Apple Podcasts is getting a subscription-based makeover.
At the company’s Spring Loaded event, Apple CEO Tim Cook announced Apple Podcasts Subscriptions, a premium podcast subscription service set to bring early access and ad-free listening to subscribers from May.
Cut to the chase
- What is it? A creator-led subscription service for Apple Podcasts
- When is it out? Sometime in May
- What will it cost? Pricing dependant on creators
Release date and price
We had been expecting the arrival of a premium Apple Podcasts service for some time, and after months of rumors, it came as no surprise to see it officially confirmed at the company’s latest announcement event.
During the livestream, Tim Cook confirmed Apple Podcasts Subscriptions will become available for Apple users sometime in May.
Rather than being a blanket subscription, the service will allow listeners to subscribe to individual content creators, who will set the pricing for their respective premium offerings (starting at ¢49 – likely around 50p – per month).
Subscriptions will be billed monthly by default, though creators can offer annual billing if they so choose, which subscribers will be able to manage from their Apple ID account settings. Free trials and sample episodes will also become available.
Through Family Sharing, up to six family members will be able to share a subscription.
What is it?
Apple Podcasts Subscriptions is a new Apple Podcasts service that will bring early access, exclusive content and ad-free listening to subscribers, curated by creators.
As above, it won’t arrive as a blanket subscription, but will instead offer listeners the option to subscribe to specific content creators, who will each determine their level of premium offering.
Apple says listeners will be able to enjoy premium subscriptions from independent creators, studios and media brands, including NPR, the LA Times, The Athletic, Sony Music Entertainment and more.
This doesn’t mean you’re going to have to pay for the podcasts you already know and love all of a sudden, mind – over a million of which are available for free via Apple’s dedicated Podcasts app – rather the service will be an optional extra for users.
Tim Cook also confirmed a new design is heading to the Podcasts app, with shows and episodes getting special pages, alongside the introduction of channels, which are groups of shows curated by creators with unique titles, descriptions and artwork.
Just as you can with shows, you’ll be able to browse free channels, which Apple says will make it easy to find more podcasts from your favorite creators, as well as paid channels that provide additional benefits for subscribers. The redesigned Apple Podcasts app will also feature an enhanced Search tab that provides quick access to Top Charts and categories.

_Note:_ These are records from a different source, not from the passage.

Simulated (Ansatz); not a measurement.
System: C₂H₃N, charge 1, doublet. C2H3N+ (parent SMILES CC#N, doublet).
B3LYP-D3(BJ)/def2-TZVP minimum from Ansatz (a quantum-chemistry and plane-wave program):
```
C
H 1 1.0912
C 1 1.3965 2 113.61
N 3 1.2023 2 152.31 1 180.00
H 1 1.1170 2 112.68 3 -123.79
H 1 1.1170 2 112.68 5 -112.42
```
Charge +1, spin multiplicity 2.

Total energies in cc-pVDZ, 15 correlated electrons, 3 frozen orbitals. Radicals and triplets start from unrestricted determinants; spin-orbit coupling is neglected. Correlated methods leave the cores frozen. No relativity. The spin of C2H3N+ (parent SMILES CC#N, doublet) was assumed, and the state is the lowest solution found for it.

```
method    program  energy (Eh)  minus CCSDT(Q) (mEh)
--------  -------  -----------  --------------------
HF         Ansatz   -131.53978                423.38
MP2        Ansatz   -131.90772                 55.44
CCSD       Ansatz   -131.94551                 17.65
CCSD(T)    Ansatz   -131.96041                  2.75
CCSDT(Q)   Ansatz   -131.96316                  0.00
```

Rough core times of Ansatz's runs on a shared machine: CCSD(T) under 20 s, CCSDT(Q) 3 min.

These visual updates will arrive on the app via iOS 14.5, iPadOS 14.5 and macOS 11.3 software updates set to drop at the end of April.
What about the creators?
As well as offering an exciting new option for podcast listeners, Apple Podcasts Subscriptions will now give creators the opportunity to build and distribute premium content.
The upcoming Apple Podcasts for Creators website will help creators learn more about podcasting, stay informed about the latest news and features and explore in-depth guides with best practices.
They’ll also be able to access an updated Apple Podcasts Connect dashboard, containing new features making it easier to manage shows on Apple Podcasts, including the ability to edit metadata, schedule and manage show availability, organize shows into channels, manage multiple users and learn how listeners are engaging with content through new performance metrics and visualization tools.
It’s from here that creators will be able enroll in the new Apple Podcasters Program – which will provide access to all the tools needed to build and distribute premium subscriptions on Apple Podcasts – for $19.99 (likely £19.99 / AU$25) per year.
Eagle-eyed Twitter users have dug into Apple’s terms and conditions, though, and discovered that the company will keep 30% of creators’ private podcast revenue if they decide to use the service, which will drop to 15% in their second year of enrolment.
That being said, this is the same commission scheme Apple already employs for its other subscription-based services.
Interestingly, Apple won’t require podcasters to create Apple-only exclusive shows, but the company does want creators to distinguish between the content streamed via Apple Podcasts and that which is streamed elsewhere – which suggests ad-free or content-heavier offerings will be available to those listening via Apple, rather than, say, Spotify.